Is it true that $\Gamma(\Lambda(T^*M)) \cong \Lambda(\Gamma(T^*M))$?

Question

Well, the question is in the title.

Is it true, that given a smooth manifold $M$, the following isomorphism holds:

$$ \Gamma(\Lambda(T^*M)) \cong \Lambda(\Gamma(T^*M)) $$ $\Gamma$ - smooth sections functor, $\Lambda$ - exterior algebra functor. Base ring for both - $C^\infty(M)$.

Motivation: I'm kind of confused, because some sources define differential forms as sections of exterior bundle, others define forms as elements of exerior algebra of sections:

For example:

• Wikipedia uses first definition https://en.wikipedia.org/wiki/Differential_form
• nLab uses second definition https://ncatlab.org/nlab/show/exterior+algebra (at the bottom)

Are those equivalent?

Answer 1

Working with smooth manifolds, these are equivalent notions because you can use partitions of unity to extend local $k$-forms to be global ones, thus writing a global $k$-form as the sum of the wedge products of global $1$-forms.

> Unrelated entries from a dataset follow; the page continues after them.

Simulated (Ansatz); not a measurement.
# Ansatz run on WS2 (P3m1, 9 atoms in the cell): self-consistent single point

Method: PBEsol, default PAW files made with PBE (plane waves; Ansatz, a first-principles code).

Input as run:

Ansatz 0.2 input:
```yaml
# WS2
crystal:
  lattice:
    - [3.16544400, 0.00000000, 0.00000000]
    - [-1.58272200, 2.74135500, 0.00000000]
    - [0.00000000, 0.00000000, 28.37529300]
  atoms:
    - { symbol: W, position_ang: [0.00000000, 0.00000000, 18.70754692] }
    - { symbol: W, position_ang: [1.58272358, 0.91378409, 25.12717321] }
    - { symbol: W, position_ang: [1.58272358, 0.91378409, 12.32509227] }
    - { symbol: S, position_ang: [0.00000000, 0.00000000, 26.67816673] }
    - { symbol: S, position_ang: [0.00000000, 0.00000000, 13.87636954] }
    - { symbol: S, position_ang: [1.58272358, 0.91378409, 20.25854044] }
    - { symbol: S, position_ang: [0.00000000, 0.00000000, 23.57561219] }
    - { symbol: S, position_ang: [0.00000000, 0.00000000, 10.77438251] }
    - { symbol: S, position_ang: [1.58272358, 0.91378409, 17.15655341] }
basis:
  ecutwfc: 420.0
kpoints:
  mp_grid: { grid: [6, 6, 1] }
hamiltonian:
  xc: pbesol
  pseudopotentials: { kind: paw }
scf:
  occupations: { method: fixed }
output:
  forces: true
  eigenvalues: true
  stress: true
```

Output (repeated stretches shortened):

The equivalence is false in the holomorphic category, not surprisingly. The simplest example I can think of is a smooth quartic ($K3$) surface $X\subset\Bbb CP^3$. It has trivial canonical bundle, so $\Lambda^2 T^*X$ is the trivial bundle, hence has global sections. On the other hand, $T^*X$ has no global holomorphic sections other than $0$ because $h^0(X,\Omega^1_X) = h^{1,0}(X) = h^{0,1}(X) = h^1(X,\mathscr O_X) = 0$.

Answer 2

By definition, a differential form of order $k$ is nothing but a section of $\Lambda^k \left(T^{*} M\right).$ It is natural unlike $\Gamma\left(\Lambda\left(T^{*} M\right)\right)$, because you want differential forms to form a bundle, so any differential form should be a section of some bundle. In particular, a differential forms of order 1 are a space $\Gamma(T^{*} M).$ Now let us describe $\Lambda^k \Gamma(T^{*} M)$, namely: since any 1-differential form has a local basis $dx_{i},$ then any element of $\Lambda^k \Gamma(T^{*} M)$ has a local basis $dx_{i_1} \wedge .. \wedge dx_{i_k}$, therefore this is a space of $k$-differential forms. Thus, you have an identification between these two spaces.